Like it or not, our culture is changing.
Culture shock is a term commonly used when we immerse ourselves in a culture different from “our own” culture, and we are confronted by life – but not as we know it. There is also the phenomenon of reverse culture shock, when you return to the home culture after living with a different one, only to feel you don’t fit in anymore.
So why am I talking about this? And more importantly, how does this relate to being smarter about the way we look after our houses?
As we often do when we feel like we have thought of something smart, I started thinking about my own experiences moving to a life in another culture. Moving was actually the easy part. It was returning to what I knew, once experiencing something new that was the shock. When you go somewhere new, at some level you are prepared. You expect different. You don’t quite know what this will look like, but you have already told yourself that this adventure might throw some curve balls you haven’t seen before. There might be food you have never tried, rules you have never thought of being important, traditions you have trouble understanding, and even more tricky at first, a language that you have never heard before. So I started thinking the term culture shock doesn’t quite seem to be the right fit and calling it a culture challenge makes far more sense to me. It’s not so much a shock when you live in another culture, but a challenge – be that good or bad – to take up the opportunities presented. I think the shock comes when we return to what we know. The home culture is seemingly unchanged, and yet it can feel foreign, because we have been challenged by something new – and this changes us.

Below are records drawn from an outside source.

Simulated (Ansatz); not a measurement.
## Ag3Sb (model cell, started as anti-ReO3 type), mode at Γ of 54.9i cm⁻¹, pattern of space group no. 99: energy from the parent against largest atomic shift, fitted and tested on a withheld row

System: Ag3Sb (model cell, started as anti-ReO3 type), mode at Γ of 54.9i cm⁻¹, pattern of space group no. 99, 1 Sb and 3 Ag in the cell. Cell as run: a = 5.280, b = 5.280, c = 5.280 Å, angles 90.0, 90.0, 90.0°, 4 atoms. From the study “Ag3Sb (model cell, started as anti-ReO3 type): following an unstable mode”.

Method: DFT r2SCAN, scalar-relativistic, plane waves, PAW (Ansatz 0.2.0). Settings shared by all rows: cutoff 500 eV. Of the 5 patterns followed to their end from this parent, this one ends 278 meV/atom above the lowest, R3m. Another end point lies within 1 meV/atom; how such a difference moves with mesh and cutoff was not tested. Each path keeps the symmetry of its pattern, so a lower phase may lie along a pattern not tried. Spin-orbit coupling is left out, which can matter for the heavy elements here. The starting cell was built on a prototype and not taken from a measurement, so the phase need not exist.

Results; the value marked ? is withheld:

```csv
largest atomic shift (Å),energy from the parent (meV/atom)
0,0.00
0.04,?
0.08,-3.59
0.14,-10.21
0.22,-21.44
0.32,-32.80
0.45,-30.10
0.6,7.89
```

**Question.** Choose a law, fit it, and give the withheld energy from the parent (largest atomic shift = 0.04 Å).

I want to use this analogy to highlight that when we choose change we are more likely to see it as a challenge, or even an opportunity. We expect something different, so it’s far easier to embrace what we get. However, the flip side of this is when we don’t choose change, but we can still feel it happening around us. In this case, we are tempted to resist it, we can be deeply disturbed by it, and sometimes it paralyses or shocks us. Sometimes living in the culture we know best, creates the worst kind of culture shock in us. This is likely to occur when we don’t feel in charge of choices, and we subsequently dig in our toes and hang on for dear life to what we know.
So, this brings me to what we all know. Culture is changing and will continue to change. The way we live today and the way we lived in the 1950s and 60s is profoundly different. In many areas of our lives we have moved with the times. We use technology, we adapt with science, we weather political leadership choices and we understand that change is a natural part of life. And then there are our houses.
Change can happen everywhere else, but couldn’t we just keep change out of our houses? A house is our shelter, our place of solace and privacy, and at the heart of our most basic needs. A house is always somebody’s home. When changes are suggested to the way we care for our homes, or how we can more effectively manage our houses, understandably, toes start to dig in. But we need to reassess the way we look after, organise and manage our homes because whether we want to change or not, the way we live and the speed at which we live has changed. And even with the best organised systems, unless we sync our systems with the technology that drives almost every other part of our lives, our houses and our homes will suffer. In other words, we know change is upon us, and perhaps this is something we can embrace as a challenge to enjoy, rather than avoiding shock and pretending our culture is not on the move.